Freight Factor: Payload-specific Fuel Efficiency
Traveling one-up in a semi-static sea of cars all headed to or from work in peak-hour traffic is practically a metaphor for envirogeddon. Not only is it the antithesis of enjoyable driving, it’s a profligate waste of energy. Some in the community are quick to point an accusatory finger at motorists, but the real blame in Australia rests with state governments, which have steadfastly, over decades, allowed public-transit infrastructure to grind practically to a halt. In the absence of a viable mass-transit system, there’s … driving. And everyone does it. With the end of oil at least foreseeable, and in the face of rampant global demand, something really should be done.

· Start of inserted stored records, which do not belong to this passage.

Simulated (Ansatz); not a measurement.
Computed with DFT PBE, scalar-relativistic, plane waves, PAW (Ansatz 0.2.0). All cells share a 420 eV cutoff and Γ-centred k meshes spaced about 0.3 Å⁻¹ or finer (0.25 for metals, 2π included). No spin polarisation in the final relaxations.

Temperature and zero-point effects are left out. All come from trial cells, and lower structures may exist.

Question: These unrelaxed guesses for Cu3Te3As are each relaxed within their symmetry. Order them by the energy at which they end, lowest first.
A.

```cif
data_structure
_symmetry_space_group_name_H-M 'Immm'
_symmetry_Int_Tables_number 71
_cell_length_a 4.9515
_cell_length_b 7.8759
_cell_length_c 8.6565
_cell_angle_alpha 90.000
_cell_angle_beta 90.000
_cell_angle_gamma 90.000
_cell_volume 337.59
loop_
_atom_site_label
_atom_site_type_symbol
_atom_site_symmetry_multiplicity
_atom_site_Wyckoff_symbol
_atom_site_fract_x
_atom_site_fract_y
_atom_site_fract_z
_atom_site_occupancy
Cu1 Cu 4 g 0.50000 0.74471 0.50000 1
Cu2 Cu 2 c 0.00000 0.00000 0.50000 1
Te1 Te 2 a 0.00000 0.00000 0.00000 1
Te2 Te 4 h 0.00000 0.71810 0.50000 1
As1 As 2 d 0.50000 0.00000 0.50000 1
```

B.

Odds-on (unless you endured more than the odd propeller-headed university physics course) you’ve never looked at fuel consumption quite like we’re about to now.
A great truth about fuel efficiency and consumption is frequently swept under the rug, conveniently, because you probably don’t think of yourself as ‘payload’. Statistically, nobody calculates their car’s payload-specific fuel efficiency. Doing so gets depressing in a big hurry anyway. People consider absolutes instead – like this: Cars drink about 11 litres per 100km whereas articulated trucks gulp about 55 litres per 100km. Therefore cars are five times more fuel efficient than trucks, right?
Wrong.
Let’s say you and your briefcase trot off to work; total mass 100kg. You get into the average Australian passenger car, which according to the Australian Bureau of Statistics (Survey of Motor Vehicle Use 2006) consumes 11.3 litres per 100km.
It seems pretty low – unremarkable, even – until you look at it like this: You’re the payload. And you’re a very small proportion of the all-up mass (probably about one-fifteenth). That means fourteen-fifteenths of the fuel you tip down the filler neck moves the metal – only one-fifteenth moves you.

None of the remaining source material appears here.